Torrential rain tore through the mountains near the Brazilian city of Rio de Janeiro, killing at least 257 people in 24 hours, the state's emergency rescue office said Wednesday.
Some survivors clung to trees to escape the water and landslides.
Rescuers used heavy machinery, shovels and bare hands to dig through debris to search for survivors. It was not immediately clear how many people were rescued. At least 50 remained missing, and officials feared that figure would rise.
The death toll is expected to rise as firefighters reach remote valleys and steep mountainsides where neighbourhoods were destroyed by mudslides and flooding, said Jorge Mario Sedlacek, the mayor of Teresopolis, a mountain town 56 kilometres north of Rio where at least 130 of the deaths occurred.
About 1,000 people there were left homeless.
"This is the largest catastrophe in the history of this town," Sedlacek said in an interview with Globo TV.
With the new disasters, more than 300 people have now died in flooding or mudslides since Christmas in southeastern Brazil.
President Dilma Rousseff signed a measure Wednesday sending $461 million to towns in Rio and Sao Paulo states that were damaged during the recent rains. The money will go to repairing infrastructure and preventing future disasters.
The president planned to fly over the most severely damaged parts of Rio on Thursday.
Eight people died in the neighbouring mountain town of Nova Friburgo, including four firefighters who were engaged in the rescue effort, according to a statement by Rio de Janeiro state's civil defence authorities. A landslide hit a fire truck and three firefighters remained missing Wednesday.
Two elderly people were among 20 who died in Petropolis, also in Rio's Serra dos Orgaos mountains.
Heavy rainfall also caused havoc earlier in Minas Gerais state north of Rio, where 16 people died in the past month and dozens of communities are in a state of emergency.
In Sao Paulo, flooding paralyzed main thoroughfares in the city since Sunday and 21 people died in collapsed homes, mudslides and flooding throughout the state.
Rio state Gov. Sergio Cabral called on the navy to lend helicopters to firefighters working as rescuers.

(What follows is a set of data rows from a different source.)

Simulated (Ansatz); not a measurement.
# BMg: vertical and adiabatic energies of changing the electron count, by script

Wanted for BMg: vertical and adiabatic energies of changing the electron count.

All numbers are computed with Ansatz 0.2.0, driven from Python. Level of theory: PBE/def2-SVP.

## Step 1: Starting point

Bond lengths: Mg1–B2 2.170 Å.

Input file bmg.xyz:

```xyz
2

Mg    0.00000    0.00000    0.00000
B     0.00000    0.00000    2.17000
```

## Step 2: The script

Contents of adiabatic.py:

"We mourn the loss of lives in this tragedy caused by the rain," said Cabral in a statement.
The storm ended Wednesday morning, but the waterlogged terrain remains unstable and a threat to communities built on the steep hillsides.
Intense summer rain often causes landslides and sudden flooding in Rio de Janeiro, threatening especially the slums. In April, 214 people died when heavy rain unleashed a mudslide, swallowing 40 homes in a hillside shantytown.